1. For example, one common IQ test has a Picture Completion scale in which subjects are asked to look at a series of pictures and identify what is missing. Some of these we might reasonably hope that an AI could complete; for example, a picture of a pitcher, tipped enough to pour water into a cup, and a cup partially filled with water -- but missing the stream of water pouring from the pitcher to the cup. Granted, the AI would have to decode the simple line drawings, hypothesize what the objects are and what the wavy lines mean, and guess that the problem is one of physics simulation. Not easy, but something that is reasonable to hope for.

Compare this to the drawing of a rabbit, missing its tail. In this case, the AI would have to compare this rabbit to a prototypical rabbit that is not like real rabbits. That is, a Google image search of rabbits finds that it is common for rabbits to have small tails that are neatly tucked away, not visible to the camera. Given a list of things that the rabbit in the drawing is missing (fur, nostrils, a vascular system, extension into the third dimension), it is perhaps unreasonable to require that a subject guess something that most rabbits do not actually have -- a big, puffy tail.

2. It is tempting to add creative thinking to this list, but it is becoming apparent that computers are good at finding edge instantiations, thinking deeply into complex problems, and exhausting multiple combinations. It's not entirely clear what is missing that is needed for "creative thinking". One possibility is that creative thinking requires not only seeing many options and picking out new ones, but also making intuitive leaps beyond what is logically suggested by the available data. If this is the case, it only remains to distinguish it from insanity, and we can indeed list it as a cognitive skill.

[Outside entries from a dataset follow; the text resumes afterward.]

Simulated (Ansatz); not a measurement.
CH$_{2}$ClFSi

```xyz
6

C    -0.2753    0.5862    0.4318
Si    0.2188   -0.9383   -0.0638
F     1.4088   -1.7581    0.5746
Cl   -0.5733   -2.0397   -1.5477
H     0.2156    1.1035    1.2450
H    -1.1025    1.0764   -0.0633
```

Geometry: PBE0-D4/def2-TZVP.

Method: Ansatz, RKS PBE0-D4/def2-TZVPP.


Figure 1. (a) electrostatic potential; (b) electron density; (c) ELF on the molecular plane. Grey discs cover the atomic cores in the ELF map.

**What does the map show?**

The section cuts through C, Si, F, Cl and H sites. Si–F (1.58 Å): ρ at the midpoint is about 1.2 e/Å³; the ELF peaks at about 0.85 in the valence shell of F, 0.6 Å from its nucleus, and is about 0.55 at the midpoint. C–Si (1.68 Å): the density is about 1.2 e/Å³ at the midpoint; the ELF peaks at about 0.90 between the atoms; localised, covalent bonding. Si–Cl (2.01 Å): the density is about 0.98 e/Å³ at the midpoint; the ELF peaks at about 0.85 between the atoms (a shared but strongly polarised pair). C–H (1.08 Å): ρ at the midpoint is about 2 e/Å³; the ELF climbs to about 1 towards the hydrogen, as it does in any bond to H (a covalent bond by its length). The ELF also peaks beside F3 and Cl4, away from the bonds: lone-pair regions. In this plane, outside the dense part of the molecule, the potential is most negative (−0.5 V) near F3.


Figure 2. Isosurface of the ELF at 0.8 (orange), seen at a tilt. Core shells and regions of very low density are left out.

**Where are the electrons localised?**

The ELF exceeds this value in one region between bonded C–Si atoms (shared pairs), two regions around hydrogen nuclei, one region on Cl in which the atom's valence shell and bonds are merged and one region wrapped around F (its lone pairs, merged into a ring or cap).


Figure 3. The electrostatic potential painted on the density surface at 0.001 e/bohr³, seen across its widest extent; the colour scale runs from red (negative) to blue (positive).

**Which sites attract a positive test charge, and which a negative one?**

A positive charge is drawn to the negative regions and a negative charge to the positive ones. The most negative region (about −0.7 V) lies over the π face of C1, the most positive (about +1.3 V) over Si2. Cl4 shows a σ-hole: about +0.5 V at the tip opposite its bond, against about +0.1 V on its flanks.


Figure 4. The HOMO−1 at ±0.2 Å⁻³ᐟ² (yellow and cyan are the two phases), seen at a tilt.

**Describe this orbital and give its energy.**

3. Agency is a tricky subject. We do not have a good explanatory model of human consciousness, but we are certain that it is an important part of how we decide upon and modify our goals. We do have a fairly good idea of how computers, including AIs, choose their goals (we program them). Current agency issues in AI have been explored in concepts such as hard takeoff, edge instantiation, and treacherous turn, but these assume that AIs continue to operate under the programing given to them by us. If consciousness is an emergent property that leads to unpredictable behaviors, we also have to wonder if there might be other things like consciousness that we do not have, and that might develop in a system that is obviously very unlike us in many ways.